From mboxrd@z Thu Jan  1 00:00:00 1970
Return-Path: <owner-linux-mm@kvack.org>
Received: from mail-ed1-f72.google.com (mail-ed1-f72.google.com [209.85.208.72])
	by kanga.kvack.org (Postfix) with ESMTP id 2592A8E0001
	for <linux-mm@kvack.org>; Mon, 10 Sep 2018 08:55:55 -0400 (EDT)
Received: by mail-ed1-f72.google.com with SMTP id g15-v6so7119821edm.11
        for <linux-mm@kvack.org>; Mon, 10 Sep 2018 05:55:55 -0700 (PDT)
Received: from mail-sor-f41.google.com (mail-sor-f41.google.com. [209.85.220.41])
        by mx.google.com with SMTPS id v50-v6sor14916499edm.17.2018.09.10.05.55.53
        for <linux-mm@kvack.org>
        (Google Transport Security);
        Mon, 10 Sep 2018 05:55:53 -0700 (PDT)
From: Michal Hocko <mhocko@kernel.org>
Subject: [RFC PATCH 0/3] rework mmap-exit vs. oom_reaper handover
Date: Mon, 10 Sep 2018 14:55:10 +0200
Message-Id: <20180910125513.311-1-mhocko@kernel.org>
In-Reply-To: <1536382452-3443-1-git-send-email-penguin-kernel@I-love.SAKURA.ne.jp>
References: <1536382452-3443-1-git-send-email-penguin-kernel@I-love.SAKURA.ne.jp>
Sender: owner-linux-mm@kvack.org
List-ID: <linux-mm.kvack.org>
To: linux-mm@kvack.org
Cc: Tetsuo Handa <penguin-kernel@I-love.SAKURA.ne.jp>, Roman Gushchin <guro@fb.com>, Andrew Morton <akpm@linux-foundation.org>

I am sending this as a follow up to yet-another timeout based proposal
by Tetsuo because I was accused that I am pushing for a solution which
I am not working on.

This is a very coarse implementation of the idea I've had before.
Please note that I haven't tested it yet. It is mostly to show the
direction I would wish to go for.

I have already explained why I hate timeout based retry loop and why
I believe a more direct feedback based approach is much better.

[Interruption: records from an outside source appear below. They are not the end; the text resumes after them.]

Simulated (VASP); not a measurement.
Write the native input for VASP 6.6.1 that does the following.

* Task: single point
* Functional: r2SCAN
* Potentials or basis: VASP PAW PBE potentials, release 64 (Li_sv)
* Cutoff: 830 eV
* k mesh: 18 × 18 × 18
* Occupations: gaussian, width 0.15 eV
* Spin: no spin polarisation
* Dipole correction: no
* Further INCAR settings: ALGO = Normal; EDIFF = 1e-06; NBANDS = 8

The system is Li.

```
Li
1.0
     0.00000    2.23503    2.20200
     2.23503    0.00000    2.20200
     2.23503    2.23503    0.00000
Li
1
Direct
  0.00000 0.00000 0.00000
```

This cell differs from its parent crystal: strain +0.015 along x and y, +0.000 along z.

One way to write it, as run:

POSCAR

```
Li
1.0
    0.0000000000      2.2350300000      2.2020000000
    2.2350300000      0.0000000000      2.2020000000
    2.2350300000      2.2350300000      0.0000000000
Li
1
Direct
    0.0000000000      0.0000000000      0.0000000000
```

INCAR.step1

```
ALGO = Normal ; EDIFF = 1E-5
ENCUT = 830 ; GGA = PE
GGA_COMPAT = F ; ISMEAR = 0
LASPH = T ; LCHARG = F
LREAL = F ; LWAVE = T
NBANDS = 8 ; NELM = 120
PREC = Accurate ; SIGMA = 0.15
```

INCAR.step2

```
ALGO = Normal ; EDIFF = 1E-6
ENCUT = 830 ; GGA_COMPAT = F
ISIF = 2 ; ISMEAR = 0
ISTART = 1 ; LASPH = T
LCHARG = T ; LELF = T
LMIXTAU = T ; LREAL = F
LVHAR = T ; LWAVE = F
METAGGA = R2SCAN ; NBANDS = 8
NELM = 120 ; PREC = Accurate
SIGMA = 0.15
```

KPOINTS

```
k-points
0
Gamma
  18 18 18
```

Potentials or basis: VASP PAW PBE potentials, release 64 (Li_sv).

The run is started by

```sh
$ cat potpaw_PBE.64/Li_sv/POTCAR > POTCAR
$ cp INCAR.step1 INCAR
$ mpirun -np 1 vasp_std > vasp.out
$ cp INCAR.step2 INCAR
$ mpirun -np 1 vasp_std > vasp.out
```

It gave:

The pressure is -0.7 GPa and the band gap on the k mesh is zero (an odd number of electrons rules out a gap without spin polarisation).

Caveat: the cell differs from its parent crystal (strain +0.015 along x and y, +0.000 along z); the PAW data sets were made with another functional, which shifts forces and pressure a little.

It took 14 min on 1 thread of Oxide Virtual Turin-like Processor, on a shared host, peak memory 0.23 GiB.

The locking protocol between the oom_reaper and the exit path is as
follows.

All parts which cannot race should use the exclusive lock on the exit
path. Once the exit path has passed the moment when no blocking locks
are taken then it clears mm->mmap under the exclusive lock. It is
trivial to use a MMF_$FOO for this purpose if people think this is safer
or better for any other reason.

The oom proper is the only one which sets MMF_OOM_SKIP with these
patches which is IMHO better because it is much easier understand the
interaction this way.

Last but not least, this is a core of the implementation. We might
want to tune the number of oom_reaper retries or to think about a more
effective tear down when there are multiple oom victims in the queue. I
would simply care about those later once we see a clear evidence that
this is needed. Ideally with a workload description and some numbers.

If this looks like a feasible idea I can spend on this more time and
turn it into something meargable.